During a U.S. Senate candidate forum Monday night in Winooski, incumbent Sen. Bernie Sanders (I-Vt.) would not commit to serving a full six-year term if reelected.
“Right now, my focus is on the year 2018, but if you’re asking me to make an absolute pledge as to whether I’ll be running for president or not, I’m not going to make that pledge,” Vermont's junior senator said. “The simple truth is I have not made that decision. But I’m not going to sit here and tell you that I may not run. I may. But on the other hand, I may not.”
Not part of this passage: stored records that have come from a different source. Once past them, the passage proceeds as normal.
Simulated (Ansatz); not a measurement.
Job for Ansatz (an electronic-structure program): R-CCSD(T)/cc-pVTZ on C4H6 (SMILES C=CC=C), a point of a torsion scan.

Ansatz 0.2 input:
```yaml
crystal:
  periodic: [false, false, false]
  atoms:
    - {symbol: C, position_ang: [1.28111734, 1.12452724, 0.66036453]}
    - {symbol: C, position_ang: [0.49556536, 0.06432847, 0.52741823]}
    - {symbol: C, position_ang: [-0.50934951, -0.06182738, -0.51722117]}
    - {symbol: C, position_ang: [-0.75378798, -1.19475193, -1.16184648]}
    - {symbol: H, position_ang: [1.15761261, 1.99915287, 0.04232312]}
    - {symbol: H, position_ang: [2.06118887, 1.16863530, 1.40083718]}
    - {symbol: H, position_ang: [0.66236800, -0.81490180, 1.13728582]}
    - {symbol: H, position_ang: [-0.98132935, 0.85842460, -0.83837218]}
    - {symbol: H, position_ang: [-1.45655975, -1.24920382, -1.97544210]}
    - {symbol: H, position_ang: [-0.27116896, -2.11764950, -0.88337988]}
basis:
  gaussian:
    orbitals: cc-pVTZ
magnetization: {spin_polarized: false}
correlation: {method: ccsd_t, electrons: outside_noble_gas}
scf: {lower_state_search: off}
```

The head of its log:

Asked again whether he would commit to serving out a third term, Sanders said, “If I’m elected president of the United States? Mmm. Probably impossible to be a senator and a president at the same time. So the answer to that is probably no. But I haven’t made that decision as to whether I’ll run.”
He added, “If I run [for president] and win, the likelihood is I will not be Vermont’s senator.”
During Sanders’ first term in the Senate, he was present for 98 percent of roll call votes. His record faded after his reelection in 2012, largely because he ran for president in 2016. That year, when Sanders lost the Democratic primary to Hillary Clinton, he missed 115 of 163 roll call votes in the Senate.
On Monday, during the debate hosted by Channel 17 and moderated by Seven Days' political editor Paul Heintz, Sanders would not pledge to have an attendance rate above 95 percent in his next term.
“I think maybe you didn’t hear me the first time," Sanders said. "I ran for president of the United States. And when you run for president of the United States, you actually go around the country. You have to campaign in order to do that."
The senator said he returned to Washington, D.C., for close, important votes during the 2016 campaign, but he denied the fact that he did, indeed, miss more votes than any other senator who ran for president in 2016.
Sen. Kirsten Gillibrand (D-N.Y.) is also considered a potential 2020 candidate for president, but she promised voters last week that she would serve out a full six-year term if reelected.
Each of the seven other Vermont candidates participating in Monday's debate — Republican Lawrence Zupan and independents Folasade Adeluola, Russell Beste, Bruce Busa, Edward Gilbert Jr., Brad Peacock and John Svitavsky — pledged to serve all six years of the term and miss no more than 5 percent of votes.
Svitavsky, unimpressed by Sanders' answer, went a step further with his pledge: "And neither will I be condescending, arrogant or insolent about it.”